Larry Riddle, Agnes Scott College

Start with an equilateral triangle **T=S(0)**. Scale **T** by a
factor of 1/3 and place 3 copies along each of the three sides of
**T** as illustrated in the diagram below to form a new image
**S(1)**. Next scale **T** by a factor of 1/9 = (1/3)^{2} and
place 12=4×3 copies along the sides of **T(1)** as illustrated to
form the image **S(2)**. For the next iteration, take 48=4×12
copies of **T** scaled by a factor of 1/27=(1/3)^{3} and place them
around the sides of **S(2)** to form the image **S(3)**.
Continue this construction. The Koch Snowflake is the limiting image
of the construction.

The sequence of sets **S(0)**, **S(1)**, **S(2)**,
**S(3)**, .... that are constructed this way form a Cauchy
sequence in the Hausdorff metric, and the limit is the Koch
snowflake [Proof].

Function

System

IFS

Animation

(hexagons)

Here is one example of an iterated function system for the Koch snowflake. This is based on scaled hexagons [Details].

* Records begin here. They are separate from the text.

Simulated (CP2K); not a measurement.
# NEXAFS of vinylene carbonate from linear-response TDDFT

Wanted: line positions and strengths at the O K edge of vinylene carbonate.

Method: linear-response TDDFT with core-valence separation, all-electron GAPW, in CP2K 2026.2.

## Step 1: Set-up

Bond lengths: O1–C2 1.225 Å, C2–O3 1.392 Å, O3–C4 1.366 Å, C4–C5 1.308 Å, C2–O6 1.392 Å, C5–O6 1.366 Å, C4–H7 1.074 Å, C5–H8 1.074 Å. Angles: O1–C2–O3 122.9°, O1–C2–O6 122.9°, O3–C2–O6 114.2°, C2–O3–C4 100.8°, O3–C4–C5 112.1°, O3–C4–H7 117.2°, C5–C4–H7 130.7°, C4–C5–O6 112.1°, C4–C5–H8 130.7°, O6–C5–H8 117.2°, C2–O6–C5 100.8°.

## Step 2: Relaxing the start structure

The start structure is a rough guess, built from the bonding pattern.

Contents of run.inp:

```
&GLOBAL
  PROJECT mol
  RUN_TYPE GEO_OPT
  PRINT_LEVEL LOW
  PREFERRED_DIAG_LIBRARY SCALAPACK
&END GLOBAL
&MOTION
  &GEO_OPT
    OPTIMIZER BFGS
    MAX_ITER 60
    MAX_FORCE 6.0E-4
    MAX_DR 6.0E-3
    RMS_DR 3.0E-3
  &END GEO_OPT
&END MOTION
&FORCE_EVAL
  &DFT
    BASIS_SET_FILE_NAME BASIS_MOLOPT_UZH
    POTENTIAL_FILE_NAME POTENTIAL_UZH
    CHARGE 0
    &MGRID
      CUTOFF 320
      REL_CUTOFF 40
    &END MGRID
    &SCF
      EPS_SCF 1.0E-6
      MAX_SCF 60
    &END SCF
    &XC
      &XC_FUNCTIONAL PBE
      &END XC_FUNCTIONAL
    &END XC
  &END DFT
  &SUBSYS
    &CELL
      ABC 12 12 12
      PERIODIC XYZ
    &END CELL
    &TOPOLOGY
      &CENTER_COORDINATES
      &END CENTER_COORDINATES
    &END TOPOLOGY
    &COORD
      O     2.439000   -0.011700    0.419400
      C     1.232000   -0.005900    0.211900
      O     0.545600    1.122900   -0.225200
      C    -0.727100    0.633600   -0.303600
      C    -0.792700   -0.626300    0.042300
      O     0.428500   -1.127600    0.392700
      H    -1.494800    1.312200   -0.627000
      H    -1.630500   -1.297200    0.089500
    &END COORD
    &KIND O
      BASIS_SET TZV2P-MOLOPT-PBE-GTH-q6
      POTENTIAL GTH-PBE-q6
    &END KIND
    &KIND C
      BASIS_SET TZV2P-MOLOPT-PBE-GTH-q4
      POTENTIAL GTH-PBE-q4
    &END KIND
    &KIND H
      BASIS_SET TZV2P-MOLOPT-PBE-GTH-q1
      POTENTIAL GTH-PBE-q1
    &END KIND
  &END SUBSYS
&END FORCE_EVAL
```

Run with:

\({f_1}({\bf{x}}) = \left[ {\begin{array}{*{20}{c}}
{ 1/2} & {- \sqrt 3 /6 } \\
{\sqrt 3 /6} & { 1/2} \\
\end{array}} \right]{\bf{x}} \) |
scale by \(1/ \sqrt{3} \), rotate by 30° |

\({f_2}({\bf{x}}) = \left[ {\begin{array}{*{20}{c}}
{ 1/3} & {0} \\
{ 0} & { 1/3} \\
\end{array}} \right]{\bf{x}} + \left[ {\begin{array}{*{20}{c}}
{1/\sqrt 3 } \\
{1/3} \\
\end{array}} \right]\) |
scale by 1/3 |

\({f_3}({\bf{x}}) = \left[ {\begin{array}{*{20}{c}}
{ 1/3} & {0} \\
{ 0} & { 1/3} \\
\end{array}} \right]{\bf{x}} + \left[ {\begin{array}{*{20}{c}}
{0} \\
{2/3} \\
\end{array}} \right]\) |
scale by 1/3 |

\({f_4}({\bf{x}}) = \left[ {\begin{array}{*{20}{c}}
{ 1/3} & {0} \\
{0} & { 1/3} \\
\end{array}} \right]{\bf{x}} + \left[ {\begin{array}{*{20}{c}}
{-1/ \sqrt 3} \\
{1/3} \\
\end{array}} \right]\) |
scale by 1/3 |

\({f_5}({\bf{x}}) = \left[ {\begin{array}{*{20}{c}}
{ 1/3} & {0} \\
{ 0} & { 1/3} \\
\end{array}} \right]{\bf{x}} + \left[ {\begin{array}{*{20}{c}}
{- 1/\sqrt 3} \\
{- 1/3} \\
\end{array}} \right]\) |
scale by 1/3 |

\({f_6}({\bf{x}}) = \left[ {\begin{array}{*{20}{c}}
{ 1/3} & {0} \\
{ 0} & { 1/3} \\
\end{array}} \right]{\bf{x}} + \left[ {\begin{array}{*{20}{c}}
{0} \\
{- 2/3} \\
\end{array}} \right]\) |
scale by 1/3 |

\({f_7}({\bf{x}}) = \left[ {\begin{array}{*{20}{c}}
{ 1/3} & {0} \\
{ 0} & { 1/3} \\
\end{array}} \right]{\bf{x}} + \left[ {\begin{array}{*{20}{c}}
{1/ \sqrt 3} \\
{- 1/3} \\
\end{array}} \right]\) |
scale by 1/3 |

This produces the following attractor consisting of 6 smaller copies of the snowflake scaled by 1/3 and one copy in the middle scaled by \(1/\sqrt{3}\). The area of the middle section is 3 times the area of the surrounding copies.

IFS

Animation

(line segments)

IFS

Animation

(triangles)

Here is another iterated function system for the Koch snowflake. This is based on a dragon curve construction [Details].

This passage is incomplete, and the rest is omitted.